How can the UK can strengthen both its energy sovereignty and economic resilience in the face of rising geopolitical and climate risks?
This was the question discussed at a House of Lords roundtable this week, that brought together more than 40 senior leaders from across government, finance, energy, academia, business and civil society, chaired by the ZERO Institute’s Director, Professor Paul Shearing.
Energy sovereignty is defined as “the capacity of a territory to meet its energy needs in an autonomous and sustainable way, to guarantee its independence, having direct control over its energy resources, production and infrastructure.”
Attendees argued that strengthening energy sovereignty is imperative for the resilience of the UK economy, and by improving one there are gains to the other.
The UK is currently an importer of energy, with net energy imports currently standing at around 45%, the majority of which is oil and gas. This reliance on imported energy makes the UK more vulnerable to geopolitical risks such as the recent Hormuz crisis, causing knock on effects on everything from consumer prices to national security. Current projections suggest that the impact of the crisis may increase fossil energy costs by around 20% this year.

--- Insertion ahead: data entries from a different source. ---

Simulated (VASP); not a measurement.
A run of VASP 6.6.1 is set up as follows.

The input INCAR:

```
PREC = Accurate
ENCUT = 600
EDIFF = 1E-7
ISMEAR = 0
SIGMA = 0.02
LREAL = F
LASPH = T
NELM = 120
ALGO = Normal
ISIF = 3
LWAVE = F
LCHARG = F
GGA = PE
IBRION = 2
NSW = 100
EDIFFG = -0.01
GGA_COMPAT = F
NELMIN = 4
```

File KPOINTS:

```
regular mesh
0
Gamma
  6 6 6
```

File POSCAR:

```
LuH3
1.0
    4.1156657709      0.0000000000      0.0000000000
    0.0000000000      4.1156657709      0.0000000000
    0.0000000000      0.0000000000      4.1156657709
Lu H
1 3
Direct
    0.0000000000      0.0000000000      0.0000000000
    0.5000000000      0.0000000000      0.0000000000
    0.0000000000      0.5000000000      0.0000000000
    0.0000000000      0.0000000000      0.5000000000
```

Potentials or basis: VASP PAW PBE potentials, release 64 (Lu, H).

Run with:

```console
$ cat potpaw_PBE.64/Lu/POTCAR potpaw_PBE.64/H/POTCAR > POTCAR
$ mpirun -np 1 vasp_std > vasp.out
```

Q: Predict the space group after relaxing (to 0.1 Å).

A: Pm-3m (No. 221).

The discussion, held under the Chatham House Rule, covered resilience, industrial strategy, financial mobilisation, the climate-energy-economic nexus, critical evidence gaps, ownership of risk and response across government, outlook for unintended consequences and policy interface with industry and academia.
The event also discussed the ‘Resilience Agenda’, two collaborative outputs co-produced by Sytemiq, the Climate Change & (In)Security Project, the ZERO Institute, and The Clingendael Institute, due to be explored further at an event on the 24th June during London Climate Action Week.

The Resilience Agenda sets out seven key priorities that can guide government policy, business and investment choices towards resilience, namely:
Expanded intelligence, foresight and analysis – anticipating security, climate and economic risks earlier and understanding how shocks can cascade across systems before they become crises.
Multi-mission innovation – developing technologies that strengthen defence, accelerate transitions and boost competitiveness together.
Europe-wide leverage – pooling demand, investment and capability across borders instead of fragmenting efforts along national lines.
Financial mobilisation – treating spending on security, climate and infrastructure not as costs to minimise, but as investments in long-term resilience and prosperity.
Leadership – enabling institutions to act more boldly and coherently.
Global outlook – reducing strategic dependencies while strengthening international partnerships that underpin a stable rules-based global order.
Societal preparedness – putting people at the centre by building social cohesion, trust and readiness so societies themselves can withstand shocks.
The House of Lords roundtable was a partnership between Systemiq Ltd., Peers for the Planet, Climate Change & (In)Security and The ZERO Institute, Chaired by ZERO Institute Director, Prof Paul Shearing and hosted by The Baroness Willis of Summertown.

It continues the ZERO Institute’s work working with policymakers and governments to accelerate the energy transition taking into account timely and relevant research.